SAIPAN, CNMI (Saipan Tribune, Jan. 3, 2013) – Attorney General Joey Patrick San Nicolas said the Northern Marianas government continues to oppose the appointment of a receiver for the NMI Retirement Fund, believing that it will further deplete funds that would otherwise go to the pension program's beneficiaries.

San Nicolas, in five-page document filed on Dec. 27, stated that it has not also been shown how a receiver will benefit the Fund and its members.

For the government, he said, appointing a receiver does nothing more than create an added expense for the agency and the position is not warranted in the case because the legal standard for appointing a receiver is not met.

But should the court decide to appoint a receiver, San Nicolas said the government is recommending Mark Heath to the position, so far the only individual contacted by the government willing to take the position if chosen. The federal court earlier sought from all parties the names of potential receivers for the Fund, the submission of which was due last week.

One lawyer, Timothy Bellas, was earlier recommended by some retirees for the Fund receivership.

Betty Johnson, a plaintiff in an ongoing case in federal court, named her own nominees last week. Her primary recommendation is Hawaii-based lawyer William J. Plum and/or The Plum Law Office ALC, whom the court earlier considered when it first planned to appoint a trustee ad litem.

Johnson's second nominee is Rawlen M.T. Mantanona and/or Cabot Montannona LLP from Guam. Both nominees are reportedly willing to serve the position immediately if selected.

Meantime, the Fund's counsels, Braddock Huesman and Daniel J. Berman, submitted to court a four-page document clarifying the receivership issue. They claimed that the request for a receivership has become a source of confusion in some of the media reports being circulated.

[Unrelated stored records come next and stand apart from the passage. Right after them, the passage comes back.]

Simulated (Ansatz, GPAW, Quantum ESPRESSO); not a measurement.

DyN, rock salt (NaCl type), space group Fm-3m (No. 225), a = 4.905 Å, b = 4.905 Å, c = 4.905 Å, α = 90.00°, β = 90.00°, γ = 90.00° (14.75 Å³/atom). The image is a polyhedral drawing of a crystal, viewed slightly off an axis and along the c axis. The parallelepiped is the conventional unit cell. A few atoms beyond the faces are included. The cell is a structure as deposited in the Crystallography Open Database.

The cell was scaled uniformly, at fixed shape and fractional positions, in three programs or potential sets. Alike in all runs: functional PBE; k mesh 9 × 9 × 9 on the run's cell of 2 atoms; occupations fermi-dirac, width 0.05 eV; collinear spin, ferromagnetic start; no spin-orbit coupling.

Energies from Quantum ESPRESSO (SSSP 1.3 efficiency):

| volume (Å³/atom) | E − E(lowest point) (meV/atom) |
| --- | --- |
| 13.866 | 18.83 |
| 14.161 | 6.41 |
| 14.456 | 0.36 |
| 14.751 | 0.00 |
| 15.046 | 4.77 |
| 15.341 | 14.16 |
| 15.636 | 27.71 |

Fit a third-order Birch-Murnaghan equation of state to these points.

They said the Fund's amended answer and cross claim clarifies that the Fund's "new" request is for a receivership over the CNMI Department of Finance and not over the Fund itself.

"This new Fund claim must be distinguished from the Fund's modest change in position to deny any receivership over the Fund. If a receivership over the Fund will facilitate the issue of remedies as against the debtor CNMI, the trustee ad litem for the Fund would agree to its appointment as the receiver so long as such additional title and office would be at no further expense to the Fund," the Fund's counsels stated in their Dec. 27 filing.

"Because the appointment of any other individuals or entities as the hypothetical receiver would presumably come at the added expense of the Fund, the Fund is unable to concur in the appointment of any other individuals or entities as a receiver. Likewise, the Fund is unable to suggest any other names for the possible position of receiver," they added.